Simulation-based power curves

6 min read

power analysis simulation statistics

Introduction

In a previous post I covered how to perform simulation-based power analyses. A limitation in that post is that usually the question is not what our power is, but rather which sample size gives us the desired power. With the code from my previous post you can get to the right sample size by changing the sample size parameters and then checking whether this gives you enough power. It’s fine, but it’s a little bit of a hassle.

A more substantive, and related, limitation is that statistical power isn’t about a single threshold number that you’re supposed to reach. Power is a curve, after all. The difference between having obtained 79% power or 80% power is only 1% and does not strongly affect the interpretation of your obtained power. The code from my previous post doesn’t really illustrate this point, so let’s do that here.

Setup

If you want to follow along, run the following setup code:

# Load packages
library(MASS)
library(tidyverse)
library(effectsize)

# Optional: Create color variables for the plots
green <- "#00B88D"
yellow <- "#f39c12"
off_white <- "#cccccc"

Let’s look at one of the scenarios from the previous post: the two t-test scenario. We have one treatment condition and two control conditions. Our goal is to have enough power to find a significant difference between the treatment condition and both control conditions. Let’s begin with a single simulation, just to see what the data would look like.

# Parameters
M_control1 <- 5
M_control2 <- M_control1
M_treatment <- 5.5
SD_control1 <- 1
SD_control2 <- SD_control1
SD_treatment <- 1.5
N <- 50

# Simulate once
control1 <- mvrnorm(N, mu = M_control1, Sigma = SD_control1^2, 
  empirical = TRUE)
control2 <- mvrnorm(N, mu = M_control2, Sigma = SD_control2^2, 
  empirical = TRUE)
treatment <- mvrnorm(N, mu = M_treatment, Sigma = SD_treatment^2, 
  empirical = TRUE)

# Prepare data
colnames(control1) <- "DV"
colnames(control2) <- "DV"
colnames(treatment) <- "DV"

control1 <- control1 %>%
  as_tibble() %>%
  mutate(condition = "control 1")

control2 <- control2 %>%
  as_tibble() %>%
  mutate(condition = "control 2")

treatment <- treatment %>%
  as_tibble() %>%
  mutate(condition = "treatment")

data <- bind_rows(control1, control2, treatment)

I’ve changed the code a little bit compared to my previous post. We still assume the same parameters in both control conditions, but now I use one of the control condition variables to set the value of the variable from the other control condition. This means you only need to set the value once and this reduces mistakes due to typos. In addition, we assume the same sample size in each condition and I also changed the parameter values.

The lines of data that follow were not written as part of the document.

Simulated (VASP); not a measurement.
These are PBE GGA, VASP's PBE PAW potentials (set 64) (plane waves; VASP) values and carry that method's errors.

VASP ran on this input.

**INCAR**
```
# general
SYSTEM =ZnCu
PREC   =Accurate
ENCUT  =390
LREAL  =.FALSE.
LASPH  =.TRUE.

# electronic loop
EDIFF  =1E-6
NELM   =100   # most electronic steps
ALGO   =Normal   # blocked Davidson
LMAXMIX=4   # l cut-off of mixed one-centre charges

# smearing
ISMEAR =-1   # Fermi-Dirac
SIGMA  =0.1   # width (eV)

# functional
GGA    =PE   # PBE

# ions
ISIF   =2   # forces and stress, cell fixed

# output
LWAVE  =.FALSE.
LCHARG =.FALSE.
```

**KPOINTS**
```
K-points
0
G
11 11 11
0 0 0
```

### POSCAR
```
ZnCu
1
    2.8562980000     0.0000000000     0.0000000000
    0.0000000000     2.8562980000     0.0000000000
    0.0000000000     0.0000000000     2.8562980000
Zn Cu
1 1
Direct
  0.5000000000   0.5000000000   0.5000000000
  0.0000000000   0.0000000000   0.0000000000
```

We inspect the data by visualizing it and by calculating a standardized effect size that quantifies the difference between the treatment condition and each of the two control conditions.

# Calculate standardized effect size
effect_size <- cohens_d(DV ~ condition, pooled_sd = FALSE,
  data = filter(data, condition != "control 1"))

# Visualize the data
ggplot(data, aes(x = condition, y = DV)) + 
  geom_jitter(width = .2, alpha = .75, color = green) + 
  stat_summary(fun.data = "mean_cl_boot", color = yellow) +
  labs(x = "Condition")

The treatment condition differs from the two control conditions with a difference equal to a Cohen’s d of -0.39.

As a reminder, I think we should analyze this data with two Welch’s two sample t-tests: one for the difference between the treatment condition and control group 1 and also one between the treatment condition and control group 2. Below is some code to run these tests with the current data frame.

t.test(DV ~ condition, data = filter(data, condition != "control 1"))
t.test(DV ~ condition, data = filter(data, condition != "control 2"))

Next we want to calculate the power. However, we don’t just want the power for a single sample size. We want to calculate the power for a range of sample sizes. So we begin by defining this range. In the example below, we create a variable called Ns that contains a sequence of values ranging from 50 to 250, in steps of 50. We also define S, which is the number of iterations in the power analysis. The higher this number, the more accurate the power analysis. Note that I’ve capitalized it this time. The final simulation parameter is i. I’ve defined this variable to keep track of how often we loop. This will be useful for figuring out where to store the p-values.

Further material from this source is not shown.